Friday, January 8, 2010

In which I enter a contest on a whim...

...and am chosen as a finalist!

A couple days ago I was reading vital internet-disseminated information (ie, perusing blogs) while at work (no, not while at work...wait, I didn't say that...) and came across a fun contest on Nathan Bransford's blog in honor of the release of his client's book, The Secret Year. The challenge was to write a diary entry or letter (something vaguely epistolary, in any case) in the voice of a teenager.

Seeing as I was at work during the slowest time of year, I thought it would be fun to type something out, and this is what I came up with:

May 5, 1780
Full sun, unseasonably warm

I know it is an awfully uncharitable thing to think, but I cannot be in the room with Aunt Madeleine’s spoilt children for more than five minutes before I start to wonder if Swift’s Modest Proposal could be tested in our household. Perhaps this is why Mother protested so violently to Father allowing me to read modern writings, though I believe the primary reason to lie more solidly in her own inability to read any but the most elementary of compositions. Anyone knows that I am most conscientious to avoid prideful thought or uncharitable comparison, but I cannot escape the fact that my mother not only far less educated but less inclined to education than I. Regardless, I shall be escaping ever the more often to the library to escape Ophelia and Cornelius (are those not the silliest names you can imagine bestowing upon children?) as they will be with us for another fortnight.

Perhaps I am in a particularly foul mood on the subject of those children as it is on their account that I am being kept from the dinner party at the Greenes’ next Thursday evening. Mother thought it a delightful idea that I remain at home and watch the miniature terrors so that Madeleine could attend the party. I protested that my old nursemaid would be better suited to the task, but as she is now the plantation’s pastry cook Mother felt she would be kept too busy at her own tasks to properly manage the children, too. In addition, she felt it would be beneficial to my moral character and maternal instinct to watch them. Maternal instinct, indeed! As though one could feel maternal toward a pair of sticky-handed demons.

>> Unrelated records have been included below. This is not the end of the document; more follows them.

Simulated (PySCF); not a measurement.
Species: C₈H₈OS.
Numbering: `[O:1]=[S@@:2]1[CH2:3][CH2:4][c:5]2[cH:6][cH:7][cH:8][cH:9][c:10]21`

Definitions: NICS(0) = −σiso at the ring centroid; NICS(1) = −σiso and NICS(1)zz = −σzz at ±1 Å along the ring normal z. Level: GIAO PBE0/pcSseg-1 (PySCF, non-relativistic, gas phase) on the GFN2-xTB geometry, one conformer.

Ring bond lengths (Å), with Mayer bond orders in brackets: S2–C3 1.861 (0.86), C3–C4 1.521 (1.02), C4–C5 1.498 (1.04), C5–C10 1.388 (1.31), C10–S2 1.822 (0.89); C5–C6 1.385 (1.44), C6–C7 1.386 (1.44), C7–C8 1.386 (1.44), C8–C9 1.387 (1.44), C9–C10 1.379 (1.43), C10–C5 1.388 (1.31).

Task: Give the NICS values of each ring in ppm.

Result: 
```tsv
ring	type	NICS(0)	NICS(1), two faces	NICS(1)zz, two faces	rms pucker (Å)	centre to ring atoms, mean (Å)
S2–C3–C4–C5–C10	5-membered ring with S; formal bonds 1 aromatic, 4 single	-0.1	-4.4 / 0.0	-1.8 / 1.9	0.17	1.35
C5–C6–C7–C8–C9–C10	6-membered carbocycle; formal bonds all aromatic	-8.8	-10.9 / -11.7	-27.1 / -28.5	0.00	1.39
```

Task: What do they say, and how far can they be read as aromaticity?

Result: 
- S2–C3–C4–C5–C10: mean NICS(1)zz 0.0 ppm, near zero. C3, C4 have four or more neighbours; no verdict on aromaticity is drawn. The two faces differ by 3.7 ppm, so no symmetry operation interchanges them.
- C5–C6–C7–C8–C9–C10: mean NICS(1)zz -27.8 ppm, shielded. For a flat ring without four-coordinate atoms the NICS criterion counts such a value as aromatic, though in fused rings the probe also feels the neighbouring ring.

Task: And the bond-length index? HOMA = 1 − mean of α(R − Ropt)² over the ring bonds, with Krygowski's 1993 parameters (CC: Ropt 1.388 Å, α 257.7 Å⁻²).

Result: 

It is almost as though Mother knows that Betty Greene has been contriving to arrange dancing after dinner, and to provide her middle brother for my partner. Betty can think of no better amusement than match-making her brothers away to her dearest friends, hoping, I suppose, that she can eventually add us as sisters. It is not that I find Jerome Greene terribly appealing—he is too short, for one, and his red hair does not suit him—but it would be nice to dance for an evening like a proper adult. No, instead I am chained to a pair of prattling, screaming Lilliputians. It seems that everyone around me is permitted some acquiescence toward adulthood—my brother joining the Congressional forces of his own volition, Betty with her little dance parties. I must content myself with books, I suppose.

Just as a lark, really--but I was thrilled to be chosen as one of five finalists from over 500 entries! It was definitely the confidence booster I needed during a very slow winter in the uplift department. Plus, finalists get a query letter critique from Nathan--though I've been using my current query and getting some response, I will definitely appreciate getting an expert point of view.


Jenny said...

Yay, Rowenna! Are you going to develop yours further? I think it's definitely the most creative of us finalists...

Rowenna said...

Hi Jenny--Congrats again! I probably won't develop this particular story any further (though this character/narrator is kind of insistent--she might crop up again!), but I might employ diary entries or letters in future projects, which I had never considered before now. I usually don't write first-person like that, and it was really fun!